Caroline Miller Design

Originally from Victoria, BC Caroline apprenticed under a jeweller in Montevideo, Uruguay and then went on to earn a Diploma in Jewellery and Small Object Design at the Kootenay School of Art and Design. She has participated in numerous group exhibitions and has won several awards for her jewellery.

Caroline works primarily with silver, gold and copper. With which she often incorporates precious and semi-precious stones. However, her taste in materials extends to plastics and found objects.

Her inspiration comes from her travels, sad sleeping dogs, small plastic toys, balance, evening light and asking, why not? Caroline is currently undertaking studies in the sculpture department at Emily Carr and she works from her studio in Squamsh, BC.

Artist Statement:
Although essentially a jeweller, I consider myself a metalsmith. The techniques of metalsmithing that have evolved for generations form the basis of my work. What I aim to do with them is to create pieces that hold a meaning as peculiar as the individual that may wear, look or touch them.

My work revolves around two distinct techniques- forging and construction. Along with my love of construction, I am progressing my interest in making modern forms and sculpture by traditional methods such as; raising, repousse and blacksmithing. These pieces range from small intricate constructed jewellery to larger copper hollowware vessels. I am interested in exploring all creative avenues between these points in metal.

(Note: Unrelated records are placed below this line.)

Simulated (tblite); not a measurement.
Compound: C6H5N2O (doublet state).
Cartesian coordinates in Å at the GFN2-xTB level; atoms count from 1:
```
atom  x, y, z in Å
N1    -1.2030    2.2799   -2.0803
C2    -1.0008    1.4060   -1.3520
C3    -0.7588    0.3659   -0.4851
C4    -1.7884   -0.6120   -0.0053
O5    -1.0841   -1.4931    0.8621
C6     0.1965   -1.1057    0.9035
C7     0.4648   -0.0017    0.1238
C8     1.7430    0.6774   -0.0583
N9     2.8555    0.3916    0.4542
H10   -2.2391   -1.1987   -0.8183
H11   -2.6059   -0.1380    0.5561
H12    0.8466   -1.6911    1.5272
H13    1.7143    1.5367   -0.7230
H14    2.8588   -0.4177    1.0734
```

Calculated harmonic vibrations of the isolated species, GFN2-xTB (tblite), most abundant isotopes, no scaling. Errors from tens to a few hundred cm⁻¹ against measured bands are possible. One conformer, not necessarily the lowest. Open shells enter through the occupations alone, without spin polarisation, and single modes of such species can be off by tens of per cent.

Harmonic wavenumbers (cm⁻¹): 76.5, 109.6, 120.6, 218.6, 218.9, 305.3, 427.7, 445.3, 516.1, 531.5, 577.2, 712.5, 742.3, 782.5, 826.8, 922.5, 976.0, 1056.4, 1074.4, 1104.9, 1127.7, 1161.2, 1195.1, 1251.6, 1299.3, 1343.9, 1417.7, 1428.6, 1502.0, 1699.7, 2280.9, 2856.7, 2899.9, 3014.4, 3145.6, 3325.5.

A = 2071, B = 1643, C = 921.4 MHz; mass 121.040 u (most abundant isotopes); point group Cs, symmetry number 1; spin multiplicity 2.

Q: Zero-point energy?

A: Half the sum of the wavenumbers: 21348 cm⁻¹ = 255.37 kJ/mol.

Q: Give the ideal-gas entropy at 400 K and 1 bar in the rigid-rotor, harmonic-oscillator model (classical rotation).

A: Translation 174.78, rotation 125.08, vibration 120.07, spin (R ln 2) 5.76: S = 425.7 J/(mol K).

The materials I use are primarily malleable metals: silver, gold, copper and steel. However, I like to meet the precious with the non-precious and I also use plastics such as formica and plexiglass. Additionally, I often incorporate semi-precious stones and materials I have found. Cast components are a frequent feature of my work.

Many of my pieces have a narrative, where others are simply aesthetic and perhaps more simply classical in style. I would say, in one sense my work is a microscopic study of the world we live in. In another, it is simply part of the world we live in.